Mary Heston, Silver Mountain Resort
For Mary Heston and her family, Silver Mountain Resort is home base. It started two decades ago, when she and her husband, Tom, moved to Idaho’s Silver Valley with their young kids. “It was pretty funny. As a young family, with four kids, we outfitted all of them first,” she remembers. “Then Tom would go skiing in his fishing gear! They could spot him a mile away in his yellow fishing pants.”
Living a few minutes away from the mountain and with Tom working on ski patrol, they became passholders in 1998. They’ve continued ever since, giving their kids season passes for Christmas gifts.
“Pretty soon [our kids] decided, all four of them, that our family tradition should be opening presents on Christmas Eve so we could get up early on Christmas morning and go skiing together,” Mary says. “It’s always fun to see the other families up there on Christmas Day.”
The four children, three boys and a girl, grew up skiing and snowboarding, and have since branched out from home. Tom travels more for work these days, too. But Silver Mountain always brings the Hestons back together. “Our family is starting to spread out,” says Mary. The kids are now in their 20s and early 30s, with some in college; there’s even a grandchild. But as other things change “we still call that home,” she says of Silver. They spend not just Christmases there, but love other traditions like spring skiing (the resort staff “fire up the barbecues—and you can ski in your shorts,” Mary says) and picking huckleberries in the summer. Using their passholder discount, they’ve often booked visiting friends and family in rooms at the Morning Star Lodge. “We call that the family annex,” Mary says with a laugh.
“We love everything about it,” she says of Silver. “That’s the crux of it—lots of good family memories and traditions, and it brings us back together.”

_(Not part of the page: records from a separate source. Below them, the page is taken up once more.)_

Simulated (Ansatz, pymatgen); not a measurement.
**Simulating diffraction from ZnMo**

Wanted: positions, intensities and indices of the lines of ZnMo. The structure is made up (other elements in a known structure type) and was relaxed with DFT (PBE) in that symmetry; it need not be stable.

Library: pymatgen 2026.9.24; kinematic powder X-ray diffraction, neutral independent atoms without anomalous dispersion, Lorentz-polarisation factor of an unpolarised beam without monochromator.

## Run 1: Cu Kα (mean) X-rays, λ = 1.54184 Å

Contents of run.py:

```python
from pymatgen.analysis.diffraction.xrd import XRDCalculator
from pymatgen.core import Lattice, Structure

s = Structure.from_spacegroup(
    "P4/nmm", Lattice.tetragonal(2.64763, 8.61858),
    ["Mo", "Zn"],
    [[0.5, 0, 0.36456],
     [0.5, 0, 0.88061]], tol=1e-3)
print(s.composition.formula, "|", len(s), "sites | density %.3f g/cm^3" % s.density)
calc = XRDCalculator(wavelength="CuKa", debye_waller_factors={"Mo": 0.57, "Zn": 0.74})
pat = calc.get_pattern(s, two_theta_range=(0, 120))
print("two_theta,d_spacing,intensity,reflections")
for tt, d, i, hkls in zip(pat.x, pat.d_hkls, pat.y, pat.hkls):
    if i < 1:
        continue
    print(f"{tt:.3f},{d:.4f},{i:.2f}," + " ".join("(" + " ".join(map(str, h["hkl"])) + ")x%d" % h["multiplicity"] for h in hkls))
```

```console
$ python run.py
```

Doug Burke, Mt. Spokane Ski and Snowboard Park
For the past 15 years, Doug Burke has been volunteering on the slopes at Mt. Spokane, working with the Powderhounds Ski Program. This multi-week lesson group is for individuals with developmental disabilities and is run at Mt. Spokane with the support of the City of Spokane Parks and Recreation Department. In addition to his wife and daughters, Doug first got involved with his son, Kyle, who has Down syndrome.
In the beginning, Kyle was 13-years-old and had never been on skis. “His first year or so, he didn’t want to ski really, he just wanted to lay in the snow and eat the snow,” Doug says. But “once he saw others having fun, he started on his way.”
“It’s a wonderful program,” Doug says. The Powderhounds primarily consists of people with cognitive delays, from children up through adults. Trained volunteers are partnered with participants, and ski and snowboard together on consecutive Saturdays through the winter.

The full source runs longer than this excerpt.